The most exciting travel experience we’ve ever enjoyed was safari in Kenya. It was a week long adrenalin rush; bumping across the African plains in a Toyota Landcruiser, stopping to eyeball a lion in the shade of a bush right beside the vehicle; pushing branches aside to enter a dappled glade where hippos basked in a small pool a few feet away; watching tiny prairie dogs tease an elephant… and so on.
Seeing animals at play in their own environment was an exhilarating privilege.
And yet, until relatively recently, I’d never quite appreciated we had a similar experience right on our own doorstep.
Maybe it’s because whale and dolphin watching trips on Tenerife is just one of a long list of things for tourists can do that it didn’t quite have the same exclusive, exciting ring to it.

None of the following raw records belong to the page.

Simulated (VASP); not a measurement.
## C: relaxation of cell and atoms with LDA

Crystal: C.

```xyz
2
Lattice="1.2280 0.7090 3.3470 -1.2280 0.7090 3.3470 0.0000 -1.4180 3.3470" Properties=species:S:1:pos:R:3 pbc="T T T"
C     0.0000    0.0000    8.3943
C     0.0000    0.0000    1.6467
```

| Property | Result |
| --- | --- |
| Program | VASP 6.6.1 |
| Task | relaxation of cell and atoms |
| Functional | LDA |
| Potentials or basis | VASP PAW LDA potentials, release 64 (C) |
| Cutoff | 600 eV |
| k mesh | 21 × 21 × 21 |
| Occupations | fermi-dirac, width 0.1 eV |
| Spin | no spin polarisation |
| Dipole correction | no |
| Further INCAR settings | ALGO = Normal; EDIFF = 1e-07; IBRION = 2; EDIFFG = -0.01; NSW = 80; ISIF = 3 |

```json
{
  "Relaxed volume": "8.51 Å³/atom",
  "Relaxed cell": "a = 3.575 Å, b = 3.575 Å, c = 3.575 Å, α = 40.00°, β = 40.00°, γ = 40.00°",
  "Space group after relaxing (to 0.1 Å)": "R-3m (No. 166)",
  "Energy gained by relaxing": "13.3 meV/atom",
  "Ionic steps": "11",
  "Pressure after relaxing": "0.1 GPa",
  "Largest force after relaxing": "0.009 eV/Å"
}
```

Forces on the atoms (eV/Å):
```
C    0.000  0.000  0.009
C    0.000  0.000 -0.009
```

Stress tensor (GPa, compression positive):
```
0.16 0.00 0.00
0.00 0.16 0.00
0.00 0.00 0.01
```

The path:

And yet being able to see dolphins and whales within a short distance from shore is a massive deal – the location might be part of Spain, but geographically this is really another type of African safari.
This really rammed home when we went out with the Gladiator earlier this year as part of research for an airline magazine article. The Gladiator is one of the Maritima Acantiladas stable of boats, sailing from Los Gigantes. It’s a 36 square metre speedboat, suitable for getting close to pods quickly but not so suitable for boozy cruises. As we left Los Gigantes ahead of a faux pirate ship blasting out pop music I said a little prayer to the god of all things not naff that I was on a serious whale watching vessel and not one where spotting whales and dolphins alone wasn’t good enough, you had to get pissed up to really enjoy it.
Thankfully we left the modern miscreants behind quickly and headed into the tranquil blue.
The funny thing is you sit there all cool, scanning the waters as the boat bobs idly, looking for a sign and then, when a sleek silver bod breaks the surface, all hell breaks loose – it’s like a van load of puppies being let free in the park (that’s us on the boat not the dolphins).
Seeing those first dolphins sent a frenzy of excitement around the boat, deservedly so; it IS exciting. Heart-pumpingly so.
As more and more dolphins broke cover all around, right beside and even under the boat, we behaved like an army of snipers, rattling off shots from our cameras with machine gun bursts, hoping to capture one of the dolphins perfectly as it gracefully dived in and out of the water. It wasn’t easy as they fair zip around the place. But it was fun trying. After a few moments though I stopped clicking and just stood, possibly open-mouthed, staring at these beautiful and incredible creatures.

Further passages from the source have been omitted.